Bring out your best dirndl

Bring out your best dirndl

Prosit! Share a pint at Oktoberfest

Five million people, seven million litres of beer and mountains of pork knuckles and sausages are part of the annual Oktoberfest held in Munich for 17 days from late September to the first weekend in October.

Five million people, seven million litres of beer and mountains of pork knuckles and sausages are part of the annual Oktoberfest held in Munich for 17 days from late September to the first weekend in October.

It is classed as the largest festival in the world and many cities and towns in North America hold their own Oktoberfest. Sooke is no exception, except their festival is for one night only and it is the eighth annual Oktoberfest.

On Oct. 15, you won’t be eating any schweinshaxe or reiberdatschi but you may be partaking of sausages and beer.

The evening at the Legion, 6726 Eustace Road, will begin with cocktails at 5:45 p.m. and proceed to a dinner of bratwurst, sauerkraut, kartoffel salat and rotkohl at 6:30 ending with Black Forest cake and apple strudel for dessert.

There will be accordian players and the singing of German songs, all geared to get people into the Oktoberfest mood. Mary Ross will squeeze out the tunes on the accordian and Janet McTavish will take a break from her English songs to sing some in German.

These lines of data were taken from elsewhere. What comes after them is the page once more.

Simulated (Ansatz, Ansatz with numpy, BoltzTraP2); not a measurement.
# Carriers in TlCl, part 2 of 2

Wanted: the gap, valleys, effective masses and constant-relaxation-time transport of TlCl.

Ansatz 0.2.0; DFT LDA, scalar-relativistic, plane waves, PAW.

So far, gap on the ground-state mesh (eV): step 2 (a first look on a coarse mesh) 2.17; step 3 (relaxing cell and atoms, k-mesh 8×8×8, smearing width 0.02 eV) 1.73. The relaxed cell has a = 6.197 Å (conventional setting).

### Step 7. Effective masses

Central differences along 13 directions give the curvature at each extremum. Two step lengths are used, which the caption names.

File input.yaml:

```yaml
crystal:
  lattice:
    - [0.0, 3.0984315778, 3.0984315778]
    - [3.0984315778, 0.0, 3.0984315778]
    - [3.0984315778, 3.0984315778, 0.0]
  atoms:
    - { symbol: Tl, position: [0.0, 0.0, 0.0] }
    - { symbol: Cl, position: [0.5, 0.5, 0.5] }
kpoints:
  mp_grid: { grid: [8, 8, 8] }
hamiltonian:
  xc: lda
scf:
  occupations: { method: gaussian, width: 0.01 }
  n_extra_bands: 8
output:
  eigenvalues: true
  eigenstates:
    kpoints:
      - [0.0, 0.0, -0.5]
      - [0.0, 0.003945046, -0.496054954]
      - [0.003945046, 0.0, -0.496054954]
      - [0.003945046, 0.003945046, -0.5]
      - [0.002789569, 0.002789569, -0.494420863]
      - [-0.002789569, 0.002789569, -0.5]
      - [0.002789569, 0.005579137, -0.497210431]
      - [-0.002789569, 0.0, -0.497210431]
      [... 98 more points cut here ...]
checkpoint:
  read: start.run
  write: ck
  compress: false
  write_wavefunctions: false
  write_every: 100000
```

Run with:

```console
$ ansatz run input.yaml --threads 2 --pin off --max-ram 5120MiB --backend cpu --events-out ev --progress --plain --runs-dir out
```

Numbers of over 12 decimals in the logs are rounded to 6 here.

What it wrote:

Tony Brouwers will do a bit of yodelling and Paul McTavish will take on the role of emcee.

People are likely to turn up on sennerhut, lederhosen and dirndl but getting dressed in German clothes is not a necessity, it’s for fun and to get into the mood, and it is strongly encouraged.

The proceeds from the evening will go to the Sooke District Lioness Club Santa Sacks program.

Tickets are available at Shoppers and Peoples Drug Mart, Jo’s Hair Design and at the Legion.

No one will want to become a “bierleichen” a German word meaning beer corpses, but if one does it is best to arrange a ride home. Have fun but do not drink and drive.

So get ready to shout “O” zapft is! when you tuck into your first beer. It is the traditional cry after the first keg is tapped in Munich.